Why AL values matter so much
The AL value is a manufacturer supplied inductance factor. It represents how much inductance a core produces per turn squared. Two cores that look similar physically can have very different AL values because the magnetic material is different. Iron powder mixes usually have much lower permeability than ferrite mixes, which means their AL values are typically much lower. In practical RF work, that difference determines whether you need 8 turns, 30 turns, or 80 turns for the same target inductance.
AL is not just a convenience number. It captures the combined effect of core permeability, geometry, and magnetic path length. If you substitute a different material or size, the inductance changes even if the winding count stays the same. This is why a reliable calculator always asks for the AL value and not just the core diameter.
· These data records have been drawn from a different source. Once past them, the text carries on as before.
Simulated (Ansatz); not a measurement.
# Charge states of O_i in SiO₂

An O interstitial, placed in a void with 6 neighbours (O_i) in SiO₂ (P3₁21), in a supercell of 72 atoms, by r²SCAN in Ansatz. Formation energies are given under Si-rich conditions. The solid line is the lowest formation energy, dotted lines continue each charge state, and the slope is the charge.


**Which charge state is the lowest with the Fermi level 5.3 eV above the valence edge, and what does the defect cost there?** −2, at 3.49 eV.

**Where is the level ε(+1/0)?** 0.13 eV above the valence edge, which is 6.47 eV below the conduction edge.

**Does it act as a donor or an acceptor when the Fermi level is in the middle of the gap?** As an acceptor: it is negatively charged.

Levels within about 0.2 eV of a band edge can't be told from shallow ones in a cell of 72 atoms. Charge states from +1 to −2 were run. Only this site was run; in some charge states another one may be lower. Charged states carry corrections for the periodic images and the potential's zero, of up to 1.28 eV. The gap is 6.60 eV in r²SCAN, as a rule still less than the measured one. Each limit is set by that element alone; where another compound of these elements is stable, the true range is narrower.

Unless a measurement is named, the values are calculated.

Common Amidon Core Materials and Typical Characteristics
The table below summarizes typical nominal properties used by RF builders. These values are commonly cited in amateur radio and magnetic core references and should be treated as representative design data. Always verify the exact catalog for your part number before committing to a production design.
| Material Mix | Core Type | Typical Initial Permeability | Typical Useful Frequency Region | Common Use |
|---|---|---|---|---|
| -2 | Iron Powder | 10 | 2 MHz to 30 MHz | Tuned inductors, HF filters, oscillators |
| -6 | Iron Powder | 8 | 20 MHz to 50 MHz | Higher HF and low VHF applications |
| -26 | Iron Powder | 75 | 0.5 MHz to 5 MHz | Lower frequency inductors and chokes |
| 43 | Ferrite | 850 | 25 MHz to 300 MHz | Broadband transformers, suppression chokes |
| 61 | Ferrite | 125 | 200 MHz to 1000 MHz | VHF and UHF transformers, baluns |
One of the biggest mistakes beginners make is assuming that a ferrite toroid and an iron powder toroid can be swapped freely. They cannot. Ferrites often offer much higher AL values, meaning you get more inductance per turn, but their frequency behavior and loss profile are different. Iron powder mixes are often preferred in resonant circuits where Q and distributed air gap behavior are useful. Ferrites are often favored for broadband transformers and EMI suppression where high permeability is valuable.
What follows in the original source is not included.